This excerpt taken from the SON 10-K filed Feb 28, 2008.
Cash flow from operations totaled $445.1 million in 2007, compared with $482.6 million in 2006. Operating cash flows in both years benefited from companywide initiatives aimed at reducing working capital, but to a lesser extent in 2007. The projected benefit obligation of the U.S. Defined Benefit Pension Plan was fully funded as of December 31, 2007. The Company froze participation for newly hired salaried and non-union hourly U.S. employees effective December 31, 2003. Based on the current actuarial estimates, the Company anticipates that the total 2008 contributions made to its benefit plans will be comparable to 2007 levels which were approximately $17 million. However, no assurances can be made about funding requirements beyond 2008, as they will depend largely on actual investment returns and future actuarial assumptions.
Cash flows used by investing activities increased from $332.1 million in 2006 to $379.6 million in 2007. The Company invested $236.3 million in four acquisitions and the purchase of the remaining minority interest in a European tube and core joint venture in 2007. This was comparable to the level of acquisition spending in 2006. As part of its growth strategy, the Company is actively seeking acquisition opportunities and the level of acquisition spending in any given year will depend on the size and number of suitable candidates identified and
the Companys success at closing the transactions. Capital spending increased by $46.1 million to $169.4 million in 2007 from $123.3 million in 2006. Capital spending is expected to return to more historic levels of approximately $125 million to $130 million in 2008.
Net cash used by financing activities totaled $75.0 million in 2007, compared with $125.7 million in 2006. Cash dividends increased 8.3% to $102.6 million during 2007. Net borrowings increased $78.7 million, primarily in connection with acquisition activities. During 2007, the Company acquired 3.0 million shares of Sonoco common stock at a cost of $109.2 million and issued shares through the exercise of previously awarded stock options for proceeds of $49.7 million.

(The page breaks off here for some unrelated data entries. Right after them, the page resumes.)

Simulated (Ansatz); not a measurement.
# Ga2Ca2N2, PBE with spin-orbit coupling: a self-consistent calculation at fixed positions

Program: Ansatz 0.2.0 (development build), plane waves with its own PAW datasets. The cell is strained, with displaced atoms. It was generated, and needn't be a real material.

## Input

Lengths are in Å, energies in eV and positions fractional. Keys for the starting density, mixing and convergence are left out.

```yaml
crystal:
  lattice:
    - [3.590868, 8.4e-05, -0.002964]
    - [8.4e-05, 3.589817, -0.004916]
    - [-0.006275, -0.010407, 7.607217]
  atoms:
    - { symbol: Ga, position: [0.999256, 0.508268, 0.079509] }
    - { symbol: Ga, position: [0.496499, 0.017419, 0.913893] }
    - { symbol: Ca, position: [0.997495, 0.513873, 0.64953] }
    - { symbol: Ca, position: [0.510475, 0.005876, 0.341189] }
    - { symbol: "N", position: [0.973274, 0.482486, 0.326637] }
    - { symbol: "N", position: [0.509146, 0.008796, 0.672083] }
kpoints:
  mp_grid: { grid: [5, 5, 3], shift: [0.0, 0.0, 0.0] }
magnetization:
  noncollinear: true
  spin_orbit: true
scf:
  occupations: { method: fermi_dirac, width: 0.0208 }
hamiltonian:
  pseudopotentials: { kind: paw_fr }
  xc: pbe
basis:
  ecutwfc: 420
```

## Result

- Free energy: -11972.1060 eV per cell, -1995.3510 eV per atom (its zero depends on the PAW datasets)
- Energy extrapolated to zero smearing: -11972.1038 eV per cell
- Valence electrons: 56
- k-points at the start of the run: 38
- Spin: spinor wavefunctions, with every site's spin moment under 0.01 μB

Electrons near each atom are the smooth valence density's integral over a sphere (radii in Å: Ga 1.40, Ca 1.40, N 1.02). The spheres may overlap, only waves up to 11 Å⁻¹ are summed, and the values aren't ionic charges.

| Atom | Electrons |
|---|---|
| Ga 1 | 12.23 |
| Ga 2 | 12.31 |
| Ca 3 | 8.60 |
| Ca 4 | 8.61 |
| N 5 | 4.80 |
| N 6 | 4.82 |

Current assets increased by $84.9 million to $1,027.7 million at December 31, 2007. This increase is largely attributable to higher levels of inventory and accounts receivable stemming from 2007 acquisitions. Current liabilities increased by $98.3 million to $758.1 million at December 31, 2007. This increase was due to higher accounts payable, accrued wages and taxes payable, partially offset by decreases in notes payable. The current ratio was 1.4 at December 31, 2007 and 2006.
The Company uses a notional pooling arrangement with an international bank to help manage global liquidity requirements. Under this pooling arrangement, the Company and its participating subsidiaries may maintain either cash deposit or borrowing positions through local currency accounts with the bank, so long as the aggregate position of the global pool is a notionally calculated net cash deposit. Because it maintains a security interest in the cash deposits, and has the right to offset the cash deposits against the borrowings, the bank provides the Company and its participating subsidiaries favorable interest terms on both.